Q: You’re known as a prankster, and you told me about a funny one you pulled on your caddie earlier this year during the Farmers Insurance Open. How did that go down? [Ed. note: Lynn has never heard of the MTV Show Catfish or Manti T’eo.]

DL: My caddie Wayne is on the dating website, plentyoffish.com. But here’s why I decided to do it is because he was annoying me. He kept telling me about these women. He’d spend all night just chatting to random people that he’d never even met.

Basically, I decided to set up a random profile. I know his likes and dislikes in a woman, so the profile I set up basically just ticked every box that he liked. Ideally, he’d like her to play golf, like food and drink, non-smoker, athletic, etc. So I ticked all the boxes there and of course the age as well was right — someone in their late 40s.

Then, I went on Google and put in ‘attractive woman in her 40s’ and went through the pictures until I decided to pick a picture where…he does like a pair of boobs, so I picked one that ticked the box.

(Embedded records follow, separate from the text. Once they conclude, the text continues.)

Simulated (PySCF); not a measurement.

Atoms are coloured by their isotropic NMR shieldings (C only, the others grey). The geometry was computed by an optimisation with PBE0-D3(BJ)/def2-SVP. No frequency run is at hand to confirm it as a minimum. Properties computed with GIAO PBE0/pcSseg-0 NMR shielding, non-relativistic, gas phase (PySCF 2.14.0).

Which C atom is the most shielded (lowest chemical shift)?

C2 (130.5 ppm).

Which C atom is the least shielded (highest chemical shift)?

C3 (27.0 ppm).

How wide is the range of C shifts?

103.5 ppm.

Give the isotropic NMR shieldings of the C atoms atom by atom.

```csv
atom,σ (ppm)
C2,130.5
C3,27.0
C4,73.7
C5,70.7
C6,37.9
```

We had separate apartments for that week in San Diego and he had just cooked dinner. We were sitting there watching TV and I had set up this whole profile right under his nose and I decided to send the first message to him as I sat there. If you could’ve seen my face as I sent it; I was just chewing on my lip trying not to laugh. Then his reaction when it came through — to say the least, he was happy.

I think I sent him a message that was like, “Hi Wayne, I just checked out your profile and you look like the right sort of guy for me. Tell me a bit about yourself.”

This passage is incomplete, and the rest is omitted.